Week 8 — Expectation & variance

Long-run average and spread of a random variable

Mathematical goal

By the end of this week you should be able to write down, compute, and reason with the two summary numbers that describe a random variable: its expectation \(E[X]\) and its variance \(\mathrm{Var}(X)\) (together with the standard deviation \(\sigma\)). Concretely, the targets are:

  • Define \(E[X]\) as a probability-weighted average of the values \(X\) can take, and \(\mathrm{Var}(X)\) as the expected squared distance of \(X\) from its own mean.
  • Compute all three numbers — \(E[X]\), \(\mathrm{Var}(X)\), and \(\sigma\) — for a discrete random variable from its pmf.
  • Prove the computational shortcut \(\mathrm{Var}(X) = E[X^2] - (E[X])^2\) and use it in place of the raw definition.
  • Prove and apply the linearity rules \(E[aX + b] = a\,E[X] + b\) and \(\mathrm{Var}(aX + b) = a^2\,\mathrm{Var}(X)\) for constants \(a\) and \(b\).

These are the first genuinely quantitative summaries of a random variable in the course. Up to now we described a random variable by its whole pmf (Week 7); this week we compress that pmf into a center and a spread, the same way a list of numbers gets summarized by a mean and a standard deviation.

The week question

A random variable, like the number correct on a guessed quiz, does not return one number — it returns a distribution of possible numbers, each with a probability. So the natural question is:

If we could repeat the experiment over and over, what number would the outcomes average out to, and how far from that average do individual outcomes typically land?

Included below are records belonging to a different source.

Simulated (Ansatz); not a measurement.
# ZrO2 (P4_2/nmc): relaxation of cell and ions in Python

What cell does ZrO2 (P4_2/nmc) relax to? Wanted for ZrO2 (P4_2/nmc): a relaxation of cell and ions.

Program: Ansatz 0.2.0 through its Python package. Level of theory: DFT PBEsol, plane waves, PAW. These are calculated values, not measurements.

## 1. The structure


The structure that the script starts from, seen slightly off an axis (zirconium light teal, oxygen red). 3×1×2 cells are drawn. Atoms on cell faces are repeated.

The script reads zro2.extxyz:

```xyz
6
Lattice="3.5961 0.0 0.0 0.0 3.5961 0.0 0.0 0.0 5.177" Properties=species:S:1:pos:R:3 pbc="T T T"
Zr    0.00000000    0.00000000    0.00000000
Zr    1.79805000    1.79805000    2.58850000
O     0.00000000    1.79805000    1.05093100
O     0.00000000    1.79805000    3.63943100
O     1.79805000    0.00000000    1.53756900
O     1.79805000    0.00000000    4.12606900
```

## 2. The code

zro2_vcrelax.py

The first half of that question is answered by the expectation; the second half by the variance and its square root, the standard deviation. This week makes both precise, proves the two algebraic facts that make them easy to work with, and connects “average out to” to the law of large numbers we will prove by simulation later in the course.

Notation

Symbol Meaning
\(X\) a random variable (this week, discrete)
\(p(x) = P(X = x)\) the probability mass function (pmf) of \(X\)
\(E[X]\) the expectation (mean) of \(X\); also written \(\mu\)
\(E[g(X)]\) the expectation of a function \(g\) of \(X\)
\(E[X^2]\) the expectation of \(X^2\) — the “second moment”
\(\mathrm{Var}(X) = \sigma^2\) the variance of \(X\) — average squared distance from the mean
\(\sigma = \mathrm{sd}(X)\) the standard deviation, \(\sigma = \sqrt{\mathrm{Var}(X)}\)
\(a, b\) fixed constants used in a linear rescaling \(aX + b\)

All sums below run over the support of \(X\) — the values \(x\) with \(p(x) > 0\).

Conceptual setup

Expectation is a long-run average. Suppose \(X\) takes values \(x_1, x_2, \dots\) with probabilities \(p(x_1), p(x_2), \dots\). If you ran the experiment a huge number of times, the value \(x_i\) would appear in roughly a fraction \(p(x_i)\) of the trials. The ordinary average of all those outcomes is therefore approximately

\[ \text{average of outcomes} \;\approx\; \sum_i x_i \, p(x_i). \]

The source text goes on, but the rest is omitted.